Dear Editor,
Permit me to inform your readership of grave developmental erosion that is seeping into the Board of Directors of the Guyana Power and Light Incorporated (GPL). I hope to reach the new Chairman of the Trade Union Recognition Board (TURB) Dr. Nanda Gopaul, whose intervention, in particular, would be most welcomed.
NAACIE, one of the unions that is recognized to represent the junior staff of GPL is required to engage the Management of GPL in relation to workers’ rights, the upholding of the Collective Labour Agreement (CLA), the continuance/security of GPL’s business. In brief, the purpose of NAACIE is securing improvements in pay, benefits, working conditions, or social and political status through collective bargaining with GPL’s Management to the benefit of all employees under its stewardship.
Editor, the aforementioned responsibilities of NAACIE cannot happen if you have the General-Secretary (GS) of said Union selecting himself to sit on the Board of Directors of GPL without the consent of the Council of said Union. The GS’s self-proclaimed role as Chief Negotiator for workers’ rights is unilateral, ultra vires, in contravention of good trade union practices and capricious. While it is not unusual for a workers’ representative to sit on the Board of Directors, the GS’s acceptance of the post of Director on the Board of Directors of GPL is a clear conflict of interest as a member of the very Board that will through management sit at the bargaining table with the very Union of which the GS is the administrative Head. The GS is answerable to the Executive Council of NAACIE.

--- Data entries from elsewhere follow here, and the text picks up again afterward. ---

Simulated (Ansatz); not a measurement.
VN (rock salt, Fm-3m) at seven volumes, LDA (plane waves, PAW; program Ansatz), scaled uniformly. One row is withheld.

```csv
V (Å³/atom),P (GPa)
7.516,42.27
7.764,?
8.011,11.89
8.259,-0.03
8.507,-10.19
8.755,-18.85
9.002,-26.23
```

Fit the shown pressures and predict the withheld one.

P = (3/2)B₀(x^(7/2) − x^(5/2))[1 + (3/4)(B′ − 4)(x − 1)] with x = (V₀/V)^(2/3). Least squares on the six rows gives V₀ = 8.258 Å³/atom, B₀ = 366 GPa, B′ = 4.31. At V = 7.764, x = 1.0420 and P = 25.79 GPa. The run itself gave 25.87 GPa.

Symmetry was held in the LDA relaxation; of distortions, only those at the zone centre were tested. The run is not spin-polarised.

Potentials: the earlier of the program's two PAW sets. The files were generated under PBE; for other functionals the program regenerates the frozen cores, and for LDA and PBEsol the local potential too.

When the workers reach out to this council to seek clarity as to how this conflict of interest may be best resolved, it was shocking to find out that the council is fractionated in its response from being unaware to sleeping. You cannot be a Director for the Company on one hand and on the other hand petitioning that same Company with respect to the CLA. It’s utterly impossible to remain partial, to separate the two portfolios.
Workers are frustrated; they have lost confidence in the GS of NAACIE. The failures of the GS resulted in the failure of the negotiations and the staff who work assiduously on the front-lines to maintain the electric infrastructure and provide customer care to the 180 thousand plus customers, still have not received back pay, or increase in salary or a bonus over the last year.
It is my hope that this letter would send a stern warning to NAACIE to get its act together immediately as the staff at GPL is fed-up with the status quo.